SC’s newly organized environmental agency shows off new logo

Myra Reece, left, the interim director of the new Department of Environmental Services, watches the unveiling of the agency sign on Monday, July 1, 2024. (Abraham Kenmore/SC Daily Gazette)

COLUMBIA — With a short countdown and a flourish, the sign for the newly organized Department of Environmental Services was unveiled Monday outside the agency’s existing home in downtown Columbia. 

It’s an offshoot of the state Department of Health and Environmental Control, which officially split in two July 1 as per a state law passed last year. The other agency is the Department of Public Health, which held a news conference on its launch last week.

 Logo for the new Department of Environmental Services (Provided by the S.C. Department of Environmental Services)
Logo for the new Department of Environmental Services (Provided by the S.C. Department of Environmental Services)

“Public health and the environment will continue to be linked, regardless of restructuring,” Myra Reece, interim director of the environmental agency, said at the unveiling. The separate agencies “now have opportunities to focus solely on the unique, critical missions of each.”

Reece has been director of DHEC’s environmental side since 2016.

Environmental Services has over 1,200 employees throughout the state. The department has five bureaus: Air quality, coastal management, land and waste management, regional and laboratory services, and water.

Besides continuing the environmental work conducted by DHEC, Environmental Services is also taking over programs that have been overseen by the Department of Natural Resources. Those are water management and aquatic invasive species

Environmental permits issued before the split are still valid, and the new department will update them as they come due for renewal, according to a press release from the department. 

For more information on either of the two new agencies, residents can visit the new websites at des.sc.gov for environmental issues and dph.sc.gov for health.

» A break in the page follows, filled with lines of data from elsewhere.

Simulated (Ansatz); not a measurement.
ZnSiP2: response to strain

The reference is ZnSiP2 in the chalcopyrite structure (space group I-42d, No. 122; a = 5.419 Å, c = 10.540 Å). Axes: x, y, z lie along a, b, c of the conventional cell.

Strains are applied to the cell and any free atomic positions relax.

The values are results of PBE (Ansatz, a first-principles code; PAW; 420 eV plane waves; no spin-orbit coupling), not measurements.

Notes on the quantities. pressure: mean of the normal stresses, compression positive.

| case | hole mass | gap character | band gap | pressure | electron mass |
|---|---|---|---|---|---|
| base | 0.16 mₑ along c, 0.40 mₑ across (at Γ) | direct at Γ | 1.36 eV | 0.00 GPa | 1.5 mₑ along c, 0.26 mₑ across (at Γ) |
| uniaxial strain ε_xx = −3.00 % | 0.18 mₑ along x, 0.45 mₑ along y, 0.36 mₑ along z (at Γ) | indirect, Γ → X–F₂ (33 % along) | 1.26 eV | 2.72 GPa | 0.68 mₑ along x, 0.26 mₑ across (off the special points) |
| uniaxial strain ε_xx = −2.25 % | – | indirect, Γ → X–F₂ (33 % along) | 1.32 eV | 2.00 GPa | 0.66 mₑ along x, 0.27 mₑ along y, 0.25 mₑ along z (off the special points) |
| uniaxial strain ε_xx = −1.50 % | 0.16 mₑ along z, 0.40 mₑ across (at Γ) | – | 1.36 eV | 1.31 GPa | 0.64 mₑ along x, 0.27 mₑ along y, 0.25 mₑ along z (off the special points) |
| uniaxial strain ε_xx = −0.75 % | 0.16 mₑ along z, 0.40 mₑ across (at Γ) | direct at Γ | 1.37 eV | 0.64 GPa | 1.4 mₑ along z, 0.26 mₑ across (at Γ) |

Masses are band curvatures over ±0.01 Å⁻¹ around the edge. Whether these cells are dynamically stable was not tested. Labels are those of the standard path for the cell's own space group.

State legislators have discussed splitting the Department of Health and Environmental Control for years before the division was finalized last year. Another proposal to merge several health-related agencies died this year in the state Legislature

Updating the signage for the two newly arranged agencies is estimated to cost $930,000. That includes changing the signs at 80 locations that average 20 signs each, as well as about 1,500 environmental signs for public notification such as swimming advisories. The average cost of each new sign is about $300, according to estimates from the state Revenue and Fiscal Affairs Office.

So far, the public health agency has spent less than $1,300 on building signs, while the environmental agency has spent about $2,600, according to an agency spokeswoman, who noted the process has just started.